Tuesday, April 6, 2021

Cooking to be Cooking

When my wife retired, she decided that she no longer wanted to be required to cook
everyday either for herself or both of us or for others unless it was a special holiday like Thanksgiving or Christmas.  Up until that point-in-time, my cooking interests were just for fun...  like making soup, biscuits, or cooking a hamburger.

So, if I wanted to eat, I had to start cooking for myself whether I liked it or not...  and, so I adopted the daily or every other day cooking routine so that I would have something to eat other than making a sandwich, cooking a burger, eggs, or oatmeal.

My base of ingredients was:  onions, garlic, peppers, celery, pepper, and olive oil

Once those were in a pot cooking, I typically added all sorts of different kinds of beans, such as:  white beans, navy beans, black beans, pinto beans and/or veges like:  broccoli, squash, zucchini, peas, or limas.  To this mixture, I would add white rice (basmati) or very thin spaghetti noodles.
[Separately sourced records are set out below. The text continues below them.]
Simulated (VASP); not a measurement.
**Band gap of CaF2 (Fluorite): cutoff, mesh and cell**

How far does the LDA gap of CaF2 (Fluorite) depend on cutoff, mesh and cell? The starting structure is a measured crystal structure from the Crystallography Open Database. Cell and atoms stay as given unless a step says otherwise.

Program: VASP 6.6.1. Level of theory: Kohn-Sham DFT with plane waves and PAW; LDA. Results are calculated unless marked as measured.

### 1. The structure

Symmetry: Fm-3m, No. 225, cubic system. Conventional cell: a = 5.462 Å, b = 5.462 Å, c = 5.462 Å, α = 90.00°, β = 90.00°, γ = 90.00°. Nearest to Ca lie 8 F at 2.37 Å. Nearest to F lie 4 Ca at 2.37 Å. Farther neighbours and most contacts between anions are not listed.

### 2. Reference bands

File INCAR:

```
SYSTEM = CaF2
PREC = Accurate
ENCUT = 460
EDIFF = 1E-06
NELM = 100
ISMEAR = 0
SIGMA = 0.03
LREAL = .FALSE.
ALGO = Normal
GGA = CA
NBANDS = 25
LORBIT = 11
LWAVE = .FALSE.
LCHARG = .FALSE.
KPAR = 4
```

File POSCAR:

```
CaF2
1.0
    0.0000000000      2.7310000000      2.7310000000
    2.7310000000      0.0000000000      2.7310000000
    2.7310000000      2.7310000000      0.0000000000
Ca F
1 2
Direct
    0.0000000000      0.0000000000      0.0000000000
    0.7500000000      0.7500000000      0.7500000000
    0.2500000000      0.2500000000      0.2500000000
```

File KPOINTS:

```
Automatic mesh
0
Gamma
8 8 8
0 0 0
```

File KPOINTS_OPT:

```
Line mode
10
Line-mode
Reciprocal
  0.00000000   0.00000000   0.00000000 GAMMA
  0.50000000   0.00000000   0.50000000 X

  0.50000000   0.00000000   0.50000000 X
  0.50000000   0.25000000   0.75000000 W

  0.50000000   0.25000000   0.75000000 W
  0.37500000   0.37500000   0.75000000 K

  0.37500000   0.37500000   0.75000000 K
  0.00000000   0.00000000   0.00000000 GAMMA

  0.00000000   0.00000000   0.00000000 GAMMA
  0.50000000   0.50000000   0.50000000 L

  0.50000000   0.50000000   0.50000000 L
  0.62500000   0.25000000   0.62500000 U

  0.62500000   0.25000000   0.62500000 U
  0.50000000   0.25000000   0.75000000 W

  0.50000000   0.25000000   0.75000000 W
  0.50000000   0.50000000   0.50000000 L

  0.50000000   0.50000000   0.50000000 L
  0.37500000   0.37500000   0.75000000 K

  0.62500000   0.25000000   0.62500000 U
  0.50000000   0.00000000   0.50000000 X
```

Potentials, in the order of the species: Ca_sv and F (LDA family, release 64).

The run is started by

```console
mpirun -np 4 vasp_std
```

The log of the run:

Not too long ago, I made lasagna with Turkey Burgers and except forgetting to cook the noodles before I put them in a glass container and into the oven, everything went ok and the damn thing tasted pretty good.

I've also made bread in a Dutch Oven and cooked a whole chicken in an Instant Pot.

I've cut my fingers several times while chopping up stuff and while I have never made anything too complicated, I am not afraid to cook other than cooking on a grill where it is difficult to gauge cooking times without a temperature probe or plenty of experience.

I don't use a whole lot of spices nor do I fully understand combinations of foods or how to offset one taste with another...  I watch cooking shows and they explain stuff like that from time-to-time but it does not sink in.

Maybe one day I will attend a cooking class.